President Donald Trump asked the man he was considering as temporary FBI director how he had voted in the 2016 presidential election, according to a person familiar with the discussion.

The question was directed to Andrew G. McCabe, the bureau’s deputy director.

Trump abruptly fired the director of the FBI, James B. Comey, in May, and at the time, the president openly discussed the need for any successor to be “loyal,” according to an adviser to the president.

The week that Comey was fired, McCabe met with Trump a handful of times, a person familiar with the meetings said.

It was at one of those meetings that Trump asked McCabe whom he had voted for, another person familiar with the encounters said. McCabe said he had not voted. The exchange was first reported by The Washington Post.

The question was unusually and overtly political for an interview related to a position in the Justice Department, which is supposed to maintain its independence from politics.

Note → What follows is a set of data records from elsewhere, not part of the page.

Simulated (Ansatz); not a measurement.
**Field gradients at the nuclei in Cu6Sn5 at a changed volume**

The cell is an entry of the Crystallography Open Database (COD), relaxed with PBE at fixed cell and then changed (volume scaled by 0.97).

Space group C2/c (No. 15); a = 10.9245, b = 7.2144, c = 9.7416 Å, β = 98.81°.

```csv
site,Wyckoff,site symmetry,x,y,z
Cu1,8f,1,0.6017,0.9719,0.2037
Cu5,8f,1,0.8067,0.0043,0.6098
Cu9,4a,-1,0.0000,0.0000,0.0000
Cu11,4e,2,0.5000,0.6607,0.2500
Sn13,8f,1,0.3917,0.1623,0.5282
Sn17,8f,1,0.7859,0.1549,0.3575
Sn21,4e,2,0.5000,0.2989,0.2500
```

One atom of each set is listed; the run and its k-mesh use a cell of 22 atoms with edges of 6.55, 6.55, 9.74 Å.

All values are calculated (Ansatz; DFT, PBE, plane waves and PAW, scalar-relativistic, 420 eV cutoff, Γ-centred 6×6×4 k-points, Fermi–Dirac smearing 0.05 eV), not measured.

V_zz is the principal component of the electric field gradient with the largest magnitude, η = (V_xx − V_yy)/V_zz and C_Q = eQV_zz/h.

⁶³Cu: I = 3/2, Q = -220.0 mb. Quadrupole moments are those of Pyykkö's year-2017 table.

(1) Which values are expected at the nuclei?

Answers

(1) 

At their final meeting, Trump offered McCabe the job and told him he planned to give him the role of acting director. The president also said that he planned to make an appearance that week at FBI Headquarters to bolster morale. McCabe told Trump that it would be a risky move after firing a well-respected director, so the president scuttled the trip, citing scheduling conflicts.

For weeks, Trump and his allies have focused their ire on McCabe. McCabe’s wife was a candidate for Virginia state Senate in 2015, and she received donations from the super PAC supporting Terry McAuliffe, the state’s governor at the time, who was a longtime ally of Hillary Clinton’s.

A White House official confirmed Tuesday night that Trump had asked the question, saying it was in the context of first asking about McCabe’s family, which led to a discussion about McAuliffe and then to how McCabe had voted. The FBI declined to comment.

Trump has also assailed the independence of the FBI, and has described its reputation as being “in Tatters,” a stunning broadside from a sitting president against a law enforcement agency he oversees. Comey has testified publicly and under oath that Trump asked for his loyalty in one of their meetings. Trump has denied the allegation.